IAN COLLINS There was a full house at the Fisher Theatre for the launch of a new book of East Anglian short stories which also showcases some of the best contemporary writing in Britain.

IAN COLLINS

There was a full house at the Fisher Theatre on Saturday for the launch of a new book of East Anglian short stories which also showcases some of the best contemporary writing in Britain.

A Distant Cry – a volume containing tales by 20 writers from the Victorian era to date – was put together by Norwich publisher Peter Tolhurst and is already a local best-seller.

As a taster of the collection, novelist Louis de Bernieres compered a programme of spell-binding readings by four of the featured literary voices.

Elspeth Barker, who lives near Aylsham, read a haunting story about a war widow visiting her husband's grave in France.
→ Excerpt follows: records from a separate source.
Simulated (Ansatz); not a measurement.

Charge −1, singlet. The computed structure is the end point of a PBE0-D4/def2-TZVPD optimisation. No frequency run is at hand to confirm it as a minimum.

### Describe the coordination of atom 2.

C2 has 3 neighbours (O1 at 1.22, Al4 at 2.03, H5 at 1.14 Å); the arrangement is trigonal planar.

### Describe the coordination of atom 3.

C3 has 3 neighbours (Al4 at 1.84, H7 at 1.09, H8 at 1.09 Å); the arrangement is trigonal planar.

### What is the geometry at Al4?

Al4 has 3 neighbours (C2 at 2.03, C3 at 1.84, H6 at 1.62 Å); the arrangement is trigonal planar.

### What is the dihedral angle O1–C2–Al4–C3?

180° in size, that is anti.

Julia Blackburn, who is based near Halesworth, offered a saga called The Mermaid. Drawn from her novel The Leper's Companions, it dealt with magical events on the North Norfolk coast in 1410 which sparked a pilgrimage to the Holy Land.

Novelist and critic DJ Taylor, lately moving to his native Norwich to complete a biography of George Orwell, read a dark tale from Breckland in authentic West Norfolk accent.

And Esther Freud contributed a story called The Visit, which trailed a then unwritten and untitled novel set in and around Walberswick where she lives some of the time.

“Over the summer my cousin Emma rented a house in Southwold where her partner, Richard Curtis, could write. He never found the time to get there, but I did,” she said.

“So I took my laptop and bicycle over on the ferry and finished the novel which I now know will be called The Sea House. It will be published next year.”

t A Distant Cry: Stories from East Anglia is published by Black Dog Books at £14.95.